Back at the police station, Cooper receives a call from Warden June who tells him that Jarrett has been spotted at a cemetery and museum called Lover's Lane. He and Johnson leave to investigate and find the wrecked car Fletcher was driving, and meet Dr. Fuller from the asylum who is looking for Fletcher. Alerted by a scream inside the museum, Cooper and Johnson interrupt Jarrett before he can murder Fletcher. They are shocked to discover that Jarrett and Dr. Fuller are working together in a scheme to create and sell furniture made from their victims bodies, but both deny harming any cheerleaders. Suddenly, Fletcher rises up and drives a butcher knife into Jarrett's mechanical arm, electrocuting both of them and Dr. Fuller.
Nevertheless, the slayings continue on campus. Bambi is enjoying a bath of milk and cookies when the killer reappears and drowns her. After a game of strip poker, Randy, Andy, and Sandy are killed in succession, and a panicked Candy discovers all the bodies before being stalked by the killer herself. She flees into the locker room where the killer reveals himself as Blue Grange, who secretly wanted to be a cheerleader instead of a football star and began murdering cheerleaders out of angst. Candy escapes onto the football field and uses her eye beams to run down Grange with a giant statue of himself, killing him. Cooper arrives to sweep Candy onto his horse named Bob and they happily ride off the field together.

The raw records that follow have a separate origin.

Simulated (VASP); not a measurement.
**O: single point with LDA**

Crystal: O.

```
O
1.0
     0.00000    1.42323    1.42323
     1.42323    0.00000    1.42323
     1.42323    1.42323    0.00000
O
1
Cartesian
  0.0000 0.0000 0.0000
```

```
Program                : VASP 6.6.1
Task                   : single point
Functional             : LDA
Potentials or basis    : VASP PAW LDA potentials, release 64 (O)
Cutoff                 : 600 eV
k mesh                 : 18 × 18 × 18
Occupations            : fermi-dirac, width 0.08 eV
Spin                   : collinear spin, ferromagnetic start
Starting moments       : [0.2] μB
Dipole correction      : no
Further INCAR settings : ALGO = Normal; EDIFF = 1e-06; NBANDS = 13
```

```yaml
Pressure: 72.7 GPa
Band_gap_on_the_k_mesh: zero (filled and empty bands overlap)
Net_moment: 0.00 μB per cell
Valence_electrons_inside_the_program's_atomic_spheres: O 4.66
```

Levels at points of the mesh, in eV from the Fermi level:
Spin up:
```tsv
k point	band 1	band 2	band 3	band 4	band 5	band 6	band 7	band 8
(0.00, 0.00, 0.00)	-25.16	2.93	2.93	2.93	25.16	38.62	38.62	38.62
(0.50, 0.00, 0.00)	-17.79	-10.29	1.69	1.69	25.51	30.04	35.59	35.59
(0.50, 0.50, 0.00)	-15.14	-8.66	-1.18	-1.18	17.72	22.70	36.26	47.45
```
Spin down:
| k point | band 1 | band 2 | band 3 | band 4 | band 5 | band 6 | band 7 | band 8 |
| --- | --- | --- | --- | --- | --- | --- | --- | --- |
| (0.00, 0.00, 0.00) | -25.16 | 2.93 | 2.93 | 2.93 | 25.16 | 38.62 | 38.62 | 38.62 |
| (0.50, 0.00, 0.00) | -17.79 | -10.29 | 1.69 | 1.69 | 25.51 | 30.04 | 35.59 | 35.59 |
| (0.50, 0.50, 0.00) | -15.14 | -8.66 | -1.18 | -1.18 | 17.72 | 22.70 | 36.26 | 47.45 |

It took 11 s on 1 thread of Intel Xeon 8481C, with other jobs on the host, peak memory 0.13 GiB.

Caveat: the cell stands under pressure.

Alfred Sole had initially been set to direct a horror film for 20th Century Fox titled Ghouls. Its plot revolved around suspended animation.[1] However, following the box office disappointment of Terror Train as well as a New York Times article on "The Death of Horror Films," Fox lost interest in the film and attempts to revive it at other studios were met with disinterest.[1]
After Ghouls fell apart, producers Doug Chapin and Barry Krost instead offered Sole Thursday the 12th which was an original screenplay written by Jaime Klein and Richard Whitley after the two screened an entry of Friday the 13th and felt it was ridiculous enough to make for a parody. Over time the slasher parody elements were downplayed as the film instead became more of a broad comedy.[1]
The film had initially been set up at Paramount Pictures, but Paramount refused to allow Chapin and Krost their choice of director and the two instead brought the film to United Artists.[1] The film had initially been set to release around Halloween 1981, but was pushed back to a spring release date the following year.[1] This may have been motivated by the Roger Corman produced Saturday the 14th which despite starting production after Thursday the 12th wrapped, was able to be released in August 1981 thanks to Corman's quick turnaround time in producing and releasing films.[1]Thursday the 12th was ultimately given the new name Pandemonium.
Reception
The film earned mostly negative reviews and performed poorly at the box office.[6]
Stephen Hill at HorrorNews wrote: "An hour and seventeen minutes has never felt so long... Pandemonium feels as though someone who had their sense of humour surgically removed is attempting to ape a Mel Brooks movie by going through all the motions."[7]
A 1990's description of the film in the Canadian edition of TV Guide referenced Tom Smothers role as a Mountie, adding the commentary, "we should sue."